EU consumers obtain access to collective redress
Consumers across the EU are about to be granted broader opportunities for the collective defence of their rights. Member states’ ambassadors today approved a deal concluded between the Croatian presidency of the Council and the European Parliament on a draft directive on representative actions for the protection of the collective interests of consumers.
The single market is not there solely to provide enhanced business opportunities to traders. It is also meant to provide consumers across the EU with added value in the form of better quality products, greater variety, reasonable prices and high safety standards. The new rules will enable consumers to seek effective judicial protection collectively when traders’ infringements of EU laws deprive them of their rights.
Darko Horvat, Croatian Minister of the Economy, Entrepreneurship and Crafts
The directive requires member states to put in place a system of representative actions for the protection of consumers’ collective interests against infringements of Union law. It covers actions for both injunctions and redress measures.

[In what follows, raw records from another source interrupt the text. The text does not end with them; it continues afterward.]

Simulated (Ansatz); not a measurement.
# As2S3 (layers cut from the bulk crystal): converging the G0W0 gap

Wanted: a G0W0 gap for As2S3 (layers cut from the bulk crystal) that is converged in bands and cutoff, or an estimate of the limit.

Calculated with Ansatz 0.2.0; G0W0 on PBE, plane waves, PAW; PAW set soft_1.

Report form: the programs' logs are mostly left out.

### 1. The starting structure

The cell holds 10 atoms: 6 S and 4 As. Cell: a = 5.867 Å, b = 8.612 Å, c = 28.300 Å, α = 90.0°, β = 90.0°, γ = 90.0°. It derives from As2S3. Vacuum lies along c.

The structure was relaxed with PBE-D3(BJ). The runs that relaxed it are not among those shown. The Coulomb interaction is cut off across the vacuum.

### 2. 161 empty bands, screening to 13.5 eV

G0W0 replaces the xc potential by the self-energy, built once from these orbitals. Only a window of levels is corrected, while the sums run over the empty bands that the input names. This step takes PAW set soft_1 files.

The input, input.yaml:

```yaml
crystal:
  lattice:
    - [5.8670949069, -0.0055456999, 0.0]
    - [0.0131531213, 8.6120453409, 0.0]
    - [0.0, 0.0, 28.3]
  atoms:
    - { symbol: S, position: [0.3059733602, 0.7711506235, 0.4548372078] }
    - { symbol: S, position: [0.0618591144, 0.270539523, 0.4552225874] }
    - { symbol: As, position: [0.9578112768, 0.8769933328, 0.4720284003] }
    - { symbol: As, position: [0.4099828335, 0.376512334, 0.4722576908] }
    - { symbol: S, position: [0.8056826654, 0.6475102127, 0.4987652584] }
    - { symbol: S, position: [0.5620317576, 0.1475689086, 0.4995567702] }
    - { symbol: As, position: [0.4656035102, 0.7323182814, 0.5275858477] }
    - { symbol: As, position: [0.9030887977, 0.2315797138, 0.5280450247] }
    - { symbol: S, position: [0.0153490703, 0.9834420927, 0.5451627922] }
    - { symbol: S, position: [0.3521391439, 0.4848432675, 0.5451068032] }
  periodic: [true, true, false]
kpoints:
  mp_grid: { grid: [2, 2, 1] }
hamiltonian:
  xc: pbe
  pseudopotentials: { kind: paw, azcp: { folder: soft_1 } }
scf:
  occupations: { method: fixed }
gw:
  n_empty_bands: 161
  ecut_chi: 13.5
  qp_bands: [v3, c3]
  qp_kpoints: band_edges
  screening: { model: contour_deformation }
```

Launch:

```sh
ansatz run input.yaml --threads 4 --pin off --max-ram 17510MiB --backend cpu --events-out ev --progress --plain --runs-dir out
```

It empowers qualified entities designated as such by member states to seek injunctions and/or redress, including compensation or replacement, on behalf of a group of consumers that has been harmed by a trader who has allegedly infringed one of the EU legal acts set out in the annex to the directive. These legal acts cover areas such as financial services, travel and tourism, energy, health, telecommunications and data protection.
As far as the eligibility criteria for qualified entities are concerned, the directive distinguishes between qualified entities entitled to bring actions in the member state where they have been designated (domestic representative actions) and those entitled to bring actions in any other member state (cross-border representative actions). For domestic actions a qualified entity will have to fulfil the criteria set out in the law of its member state of designation, whereas for cross-border actions it will have to fulfil the harmonised criteria set out in the directive.
As a safeguard against abusive litigation, the directive provides clear rules on the allocation of judicial costs in a representative action for redress based on the ‘loser pays’ principle. Furthermore, with a view to avoiding conflicts of interest, it imposes on qualified entities a number of transparency requirements, in particular as regards their funding by third parties.
Member states will have 24 months from the entry into force of the directive to transpose it into national law, as well as an additional 6 months to start applying these provisions.
The directive will apply to representative actions brought on or after the date of its application.
On the basis of the agreed text and after the usual legal linguistic scrutiny, the Council will adopt its position at first reading. The European Parliament will then approve the Council’s position at first reading and the directive will be deemed to have been adopted.
The directive was proposed by the Commission in April 2018 as part of the Commission’s ‘New deal for consumers’ package, which aimed to ensure fair and transparent rules for EU consumers. The directive on the better enforcement and modernisation of EU consumer protection rules, which was also proposed under the same package, was adopted on 27 November 2019.